COURT ORDERS SHELL TO PAY US$1.5 BILLION COMPENSATION TO NIGERIAN COMMUNITIES

A Nigerian court ordered Royal Dutch Shell Today to pay southern communities US$1.5 billion in compensation for environmental pollution and degradation in the oil-rich Niger Delta.

Justice Okechukwu Okeke of the federal high court in the oil industry center, Port Harcourt, ruled that Shell, in its capacity as the operator of a joint venture that includes the Nigerian government, France’s Total and Italy’s ENI, was obliged to pay the sum first ordered by the country’s parliament in August 2004, a court registrar said. The registrar spoke on condition of anonymity because he was not authorized to speak to the media about the case.
Stuart Bruseth, Shell spokesman in London, confirmed the ruling and said he believed the company has “strong grounds to appeal.” Shell had gone to court to challenge the lawmakers’ decision made in response to a petition by ethnic Ijaws. The joint venture Shell operates produces a little under half of Nigeria’s 2.5 million barrels daily of oil exports.

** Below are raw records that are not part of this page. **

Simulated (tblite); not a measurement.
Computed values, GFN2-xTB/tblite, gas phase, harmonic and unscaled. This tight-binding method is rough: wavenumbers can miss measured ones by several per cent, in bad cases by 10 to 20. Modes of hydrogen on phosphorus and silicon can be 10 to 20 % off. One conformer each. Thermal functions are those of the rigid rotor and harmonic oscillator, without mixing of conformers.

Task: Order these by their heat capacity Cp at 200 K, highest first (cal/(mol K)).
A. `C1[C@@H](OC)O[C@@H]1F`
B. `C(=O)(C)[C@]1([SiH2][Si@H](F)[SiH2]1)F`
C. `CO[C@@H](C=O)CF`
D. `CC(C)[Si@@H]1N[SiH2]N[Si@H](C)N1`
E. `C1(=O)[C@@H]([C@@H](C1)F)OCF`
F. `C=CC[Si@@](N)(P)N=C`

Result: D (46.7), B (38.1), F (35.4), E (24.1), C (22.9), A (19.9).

The oil wealth has long been a source of tension in southern Nigeria, where communities say they see too little benefit and bear too much burden. In the latest unrest over the past week, militants have abducted foreign oil workers, blown up pipelines and sabotaged a Shell oil loading platform, forcing the company to shut off the flow of several hundred thousand barrels of oil.